Alibaba’s Gateway ’17 Opens New Doors to Chinese Market for Detroit Businesses

By Daniel Lai & Daniel A. Washington 

Alibaba Group Ltd.’s Gateway ’17 export conference held on June 20-21 at Cobo Center was the company’s first-ever event of its magnitude, attracting more than 3,000 businesses, entrepreneurs and media from 48 states, and many from the Detroit region.

“I cannot imagine a more fitting or welcoming place for our first Gateway event,” said Michael Evans, president of Alibaba Group, about the importance of Detroit during his opening remarks.

As a global leader in facilitating transactions and exchanges of goods and services for small businesses, entrepreneurs and consumers in China, Alibaba is looking to open new doors for businesses across the Midwest.

“Today I want to tell the people: If you miss the opportunity of selling products to China, you will miss the opportunity, you will miss the future,” said Jack Ma, founder and executive chairman of Alibaba Group, in a conversation with PBS anchor Charlie Rose.

The opening ceremony included a surprise visit and remarks from local businessman Dan Gilbert, founder and chairman of Quicken Loans and Rock Ventures. Gilbert spoke briefly during a fireside chat with Lisa Ling, executive producer and host of “This is Life” on CNN.

“The truth is you can’t be afraid of failure in business,” Gilbert said. “You have to embrace it and all the opportunities afforded you to be successful – if you don’t you will never gain wealth.”

The conference included several keynotes and remarks from local and national figures, including:  Lt. Gov. Brian Calley, Detroit Mayor Mike Duggan, Camping World and Good Sam Enterprises CEO Marcus Lemonis, UPS CEO David Abney,and many more.

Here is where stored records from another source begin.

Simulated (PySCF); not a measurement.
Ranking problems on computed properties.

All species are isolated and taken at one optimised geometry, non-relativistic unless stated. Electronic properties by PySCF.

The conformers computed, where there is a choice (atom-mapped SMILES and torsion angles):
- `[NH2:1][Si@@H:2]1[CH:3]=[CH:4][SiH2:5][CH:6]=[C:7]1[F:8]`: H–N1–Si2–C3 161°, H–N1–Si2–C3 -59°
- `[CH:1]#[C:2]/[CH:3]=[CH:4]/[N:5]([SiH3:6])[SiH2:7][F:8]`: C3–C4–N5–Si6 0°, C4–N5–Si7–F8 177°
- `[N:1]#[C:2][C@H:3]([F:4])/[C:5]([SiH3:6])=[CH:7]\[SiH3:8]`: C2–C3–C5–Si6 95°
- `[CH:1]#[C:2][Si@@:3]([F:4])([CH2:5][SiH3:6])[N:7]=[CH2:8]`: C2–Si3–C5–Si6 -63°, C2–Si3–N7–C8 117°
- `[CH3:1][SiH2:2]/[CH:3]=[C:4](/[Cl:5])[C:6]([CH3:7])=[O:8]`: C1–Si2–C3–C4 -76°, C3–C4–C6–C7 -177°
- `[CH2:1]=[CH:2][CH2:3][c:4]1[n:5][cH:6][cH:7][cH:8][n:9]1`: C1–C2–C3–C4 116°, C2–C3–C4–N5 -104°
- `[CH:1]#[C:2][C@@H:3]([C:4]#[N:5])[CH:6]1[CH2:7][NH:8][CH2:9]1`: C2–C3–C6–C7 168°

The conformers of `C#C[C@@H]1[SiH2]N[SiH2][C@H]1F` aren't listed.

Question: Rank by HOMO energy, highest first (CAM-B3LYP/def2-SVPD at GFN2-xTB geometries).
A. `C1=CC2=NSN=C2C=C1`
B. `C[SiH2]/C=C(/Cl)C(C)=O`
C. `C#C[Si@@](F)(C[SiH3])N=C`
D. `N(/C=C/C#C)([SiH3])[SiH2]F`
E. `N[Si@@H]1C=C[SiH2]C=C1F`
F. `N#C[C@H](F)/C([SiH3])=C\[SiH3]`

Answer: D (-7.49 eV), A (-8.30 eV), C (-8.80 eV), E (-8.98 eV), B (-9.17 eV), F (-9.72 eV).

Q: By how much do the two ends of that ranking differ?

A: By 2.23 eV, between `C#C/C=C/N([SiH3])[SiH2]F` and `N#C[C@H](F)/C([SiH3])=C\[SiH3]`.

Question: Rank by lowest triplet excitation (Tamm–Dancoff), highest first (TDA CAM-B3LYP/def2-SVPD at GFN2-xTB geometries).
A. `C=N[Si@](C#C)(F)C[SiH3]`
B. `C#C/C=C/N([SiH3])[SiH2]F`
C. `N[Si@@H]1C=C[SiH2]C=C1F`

View highlights from the Conference here.

Alibaba Founder Jack Ma: The Future Belongs to Small Businesses

The future belongs to small businesses that are flexible enough to embrace e-commerce, Jack Ma, founder and executive chairman of Alibaba Group, predicted during a poignant keynote address at the Gateway ’17 export forum in Detroit.

Ma told the standing room-only crowd that the dominance of giant companies is declining as more small companies can cheaply and easily market their services on the internet.

“The internet is the opportunity of a lifetime for small businesses,” Ma said.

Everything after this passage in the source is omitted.